Bradley v. United States

PETITIONER: Bradley
RESPONDENT: United States
LOCATION: Allegheny County District Court

DOCKET NO.: 71-1304
DECIDED BY: Burger Court (1972-1975)
LOWER COURT: United States Court of Appeals for the First Circuit

CITATION: 410 US 605 (1973)
ARGUED: Jan 08, 1973
DECIDED: Mar 05, 1973

ADVOCATES:
Lacovara -
William P. Homans, Jr. - for petitioners

Facts of the case

Question

Media for Bradley v. United States

Audio Transcription for Oral Argument - January 08, 1973 in Bradley v. United States

Warren E. Burger:

-- this morning in number 71-1304, Bradley against the United States.

Mr. Homans you may proceed whenever you’re ready.

William P. Homans, Jr.:

Mr. Chief Justice and may it please the Court.

This is a petition for writ of certiorari to a final order of the Court of Appeals for the First Circuit which order appears on page 20 of the record appendix herein in response to a motion for an order vacating sentences and for remand and for motion for state of mandate which appear respectively on pages 16, 17, and 18 of the record appendix.

The motions filed by the petitioners in this case filed an order by the Court of Appeals affirming a judgment -- or judgment of conviction against the four petitioners on the merits following a prosecution for violation of 26 U.S. Code Section 4705 (a) now repealed, and 26 U.S. Code 7237 (b).

Warren E. Burger:

Mr. Homans, I think you can help a little bit.

Is there anything in this record that affirmatively indicates that the District Judge did not consider probation?

Can you help me on that?

William P. Homans, Jr.:

Yes, Your Honor.

The only thing that would appear in this record may it please the Court, is in the petition for certiorari.

I believe it appears on page -- in any event as I come to it, Your Honor.[Voice Overlap]

Warren E. Burger:

Well, there’s nothing at Judge Rozanski’s order that would indicate the judgment and commitment doesn’t indicate --

William P. Homans, Jr.:

No, Your Honor, not one way or the other.

Warren E. Burger:

And ordinarily, a District Judge would not give any indication one way or the other, would he?

William P. Homans, Jr.:

Even though, Your Honor, in the form of judgment in which is prescribed.
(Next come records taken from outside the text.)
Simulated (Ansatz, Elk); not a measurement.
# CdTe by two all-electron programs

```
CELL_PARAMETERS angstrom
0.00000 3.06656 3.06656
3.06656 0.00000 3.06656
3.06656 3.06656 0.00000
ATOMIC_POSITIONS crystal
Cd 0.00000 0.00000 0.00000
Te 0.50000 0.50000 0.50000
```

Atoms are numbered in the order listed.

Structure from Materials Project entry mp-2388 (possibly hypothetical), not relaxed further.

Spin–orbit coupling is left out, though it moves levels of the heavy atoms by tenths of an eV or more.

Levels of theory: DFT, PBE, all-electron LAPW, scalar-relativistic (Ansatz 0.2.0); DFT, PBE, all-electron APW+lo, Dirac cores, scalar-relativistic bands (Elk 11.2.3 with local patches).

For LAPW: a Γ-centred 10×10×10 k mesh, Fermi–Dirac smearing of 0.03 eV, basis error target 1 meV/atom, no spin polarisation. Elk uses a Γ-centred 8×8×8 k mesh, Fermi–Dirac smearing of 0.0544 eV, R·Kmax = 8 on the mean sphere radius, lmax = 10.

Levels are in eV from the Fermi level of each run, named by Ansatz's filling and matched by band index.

There’s no indication one way or another and off the record, Your Honor and I can’t go off the record.

We did file motions after the affirmance on the merits is distinguished from the so-called appendage to the appeal which is an issue here.

We did found motions in the District Court upon which the District Court took no action and I believe reference to those appears in the docket on page 2, February 8, motion for order vacating sentences and for remand of appellant filed motions for mandate filed in Court of Appeals.

That is the only indication, may it please the Court, that such a motion was filed in the District Court prior to what being filed in the Court of Appeals.

In any event, Mr. Chief Justice and members of the Court, this was a prosecution under the prior drug law which was repealed by Public Law in 91-513 effective May 1, 1971.

The indictment, which appears on pages 2 through 5 inclusive of the appendix, charged a conspiracy in several of the counts between four -- between March 4, 1971 and March 12, 1971 as well as charging under 4705 of former Title 26, several -- all of the defendants the substantive offense of giving away selling or the distribution of cocaine.

The indictment may it please the Court, also charge in counts, which are not material here, three of the four petitioners was carrying a firearm during the commission of felony.

The important aspect to this case so far as the indictment is concern is that the indictment alleged that the offense took place between March 4 and March 10, 1971, which was before May 1, 1971 the effective date of repeal as a result of 91-513 Public Law.

91-513 of the prior drug law, which contain among other statutes 26 U.S. Code Section 7237 (d), which appears again on pages three of the petitioner’s brief and provides as Your Honors are aware that upon conviction of offenses the penalty and I emphasize penalty for which is provided in sub-section (b) of this Section that the imposition or execution of sentence shall not be suspended, probation shall not be granted and in the case of a violation of a law relating to narcotic drugs, Section 4202 of Title 18.

The statutes otherwise providing for parole shall not apply.

I would emphasize in connection of later portions of the argument the language in (d) of 7237, which says, upon conviction of any offense, the penalty for which is provided in sub-section (b) referring that in sub-section (b) of 7237, that provides, whoever conspires to commit an offense described in 4705 (a) shall be imprisoned not less than five or more than 20 years.

And in addition, may be fined not more than $20,000.

Thus, may it please the Court, in accordance at least for the language of 7237 (d), the penalty appears in Section (b).

Again and I'm hesitant to read statutes except that the wording of the very statutes involved in it here is important to the decision in this case.

There were two saving statutes involved, may it please the Court in this case.